I decide to try for a nap, or at least just lie down, at about 4pm. Starting to get a little impatient with F who hasn’t been helping with many camp chores, often messing with electronics. He and I are good friends so I’m doing my best to coach him along (he who has been on 2 trips without me before). I still kinda feel like I’m carrying the trip. But, I’m enjoying my time on Cherry, so I try not to let it bother me.

We ended up having dinner early again, Mountain House beef stroganoff, which we thought was quite good. The wind mostly died down after 7, and we thought about going out to fish, but decided against it since the landing wasn’t the greatest (rocky and slippery) even with good lighting. We had heard that there may be some thunderstorms overnight and the next few nights for the area, so we decided to leave Cherry the next day, one day early. We ended up going to bed at 8:20pm after a little whiskey. We planned to be up at 5:45am.

 



Part 6 of 1


* Wednesday, September 12, 2018 *

We got up early and made sure to have a substantial breakfast of flaxseed oatmeal and GORP and coffee, which I had time to make while F was still in the final phases of taking down and packing up all of his stuff, which I had come to accept. I took some time to take some photos of the gorgeous sunrise - you can't not, when it's this good. It was hard to leave this place.

We headed out of Amoeber into Little Knife and paddled all the way down Knife and get a spot on the west end of Knife for our last site. We trolled the whole way and I hooked into a nice ~18” smallmouth that put up a really nice fight. It ended up being the only fish of the trip, which was kind of a bummer, but we didn’t get completely skunked so it was more OK. It was cloudy all day, with different layers of thick clouds, with no wind whatsoever. It was in the high 60s, maybe it topped out at 70 that day. Paddling in a t-shirt, with no wind, I was sweating a bit. A light breeze would have been nice, but it was still awesome.

We saw a lot of loons on our paddle down, calling to each other, diving and surfacing. Some of them let us get really close. It was a really, really nice paddle. Something about it was special to me. The Canadian side was burned for a lot of it. There’s a nice narrow spot between Little Knife and Knife that is very picturesque.

One thing I haven’t mentioned at all yet for this trip? Bugs! You know why? It’s NOT because they don’t bother me! They love me! But they’re basically nonexistent! I was able to wear a t-shirt like 75% of the trip! The weather was perfect.

We got to our site at the bend of a cliffside on west Knife around 1:30 or 2pm and found it quite decent. It would be great for large groups, with a huge mostly flat area that also accumulated water quickly during rain (as we found out). The site had unfortunately been abused, with many places where limbs of live trees had been cut off, and bushes removed. I felt bad thinking one spot would make a good place to hang my hammock, once I noticed the damage to the trees. I ended up hanging it anyway since it was one of the only places, and I wanted to use it again before the end of the trip.

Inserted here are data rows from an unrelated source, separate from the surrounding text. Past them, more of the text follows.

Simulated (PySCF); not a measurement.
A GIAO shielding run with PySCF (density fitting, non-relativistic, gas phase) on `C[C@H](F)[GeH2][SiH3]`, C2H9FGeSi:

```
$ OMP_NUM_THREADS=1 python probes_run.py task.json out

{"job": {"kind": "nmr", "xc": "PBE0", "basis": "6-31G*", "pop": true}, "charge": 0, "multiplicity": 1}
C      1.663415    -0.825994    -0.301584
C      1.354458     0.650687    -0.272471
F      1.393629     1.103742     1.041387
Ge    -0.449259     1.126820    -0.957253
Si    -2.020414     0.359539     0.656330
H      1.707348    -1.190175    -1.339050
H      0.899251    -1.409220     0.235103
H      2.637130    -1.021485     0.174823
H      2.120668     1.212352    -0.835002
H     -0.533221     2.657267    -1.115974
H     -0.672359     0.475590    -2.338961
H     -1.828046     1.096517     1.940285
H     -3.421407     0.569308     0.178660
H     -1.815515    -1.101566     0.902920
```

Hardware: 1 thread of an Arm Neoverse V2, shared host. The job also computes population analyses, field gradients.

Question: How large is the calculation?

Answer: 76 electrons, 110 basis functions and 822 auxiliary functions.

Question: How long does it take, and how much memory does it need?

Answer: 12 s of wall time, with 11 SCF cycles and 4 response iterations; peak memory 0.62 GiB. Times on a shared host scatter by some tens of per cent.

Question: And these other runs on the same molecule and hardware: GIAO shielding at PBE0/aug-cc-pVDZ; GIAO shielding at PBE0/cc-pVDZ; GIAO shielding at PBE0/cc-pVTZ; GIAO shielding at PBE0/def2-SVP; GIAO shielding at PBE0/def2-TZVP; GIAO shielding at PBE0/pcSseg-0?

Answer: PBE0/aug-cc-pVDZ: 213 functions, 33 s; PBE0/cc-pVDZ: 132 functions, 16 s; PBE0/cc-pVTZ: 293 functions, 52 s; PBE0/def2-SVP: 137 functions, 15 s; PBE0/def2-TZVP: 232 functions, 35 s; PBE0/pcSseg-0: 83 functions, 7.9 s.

It turned out that you can hike up the cliffside by our site (that's where the latrine is - up!). We hiked up a bit and didn't find some epic lookout point, but we did get some nice views regardless. We commented how you could almost hang a hammock between some of the trees up there and get a nice view out at the lake.

We decided to try fishing that evening with some dark clouds far away, knowing we might only have 15-20 minutes. We went out and trolled east and back, for literally about 20 minutes, before we heard thunder and booked it back to the site. I noticed there were no more canoes on the lake like we had seen earlier in the day!

What followed was a crazy thunderstorm, with 40-50mph gusts and huge pelting raindrops, that lasted for about 20 minutes as it blew through the lake. My friend and I had our raingear on and just stood out in camp enjoying the craziness, hooting and hollering with nature. Whiskey may or may not have been involved!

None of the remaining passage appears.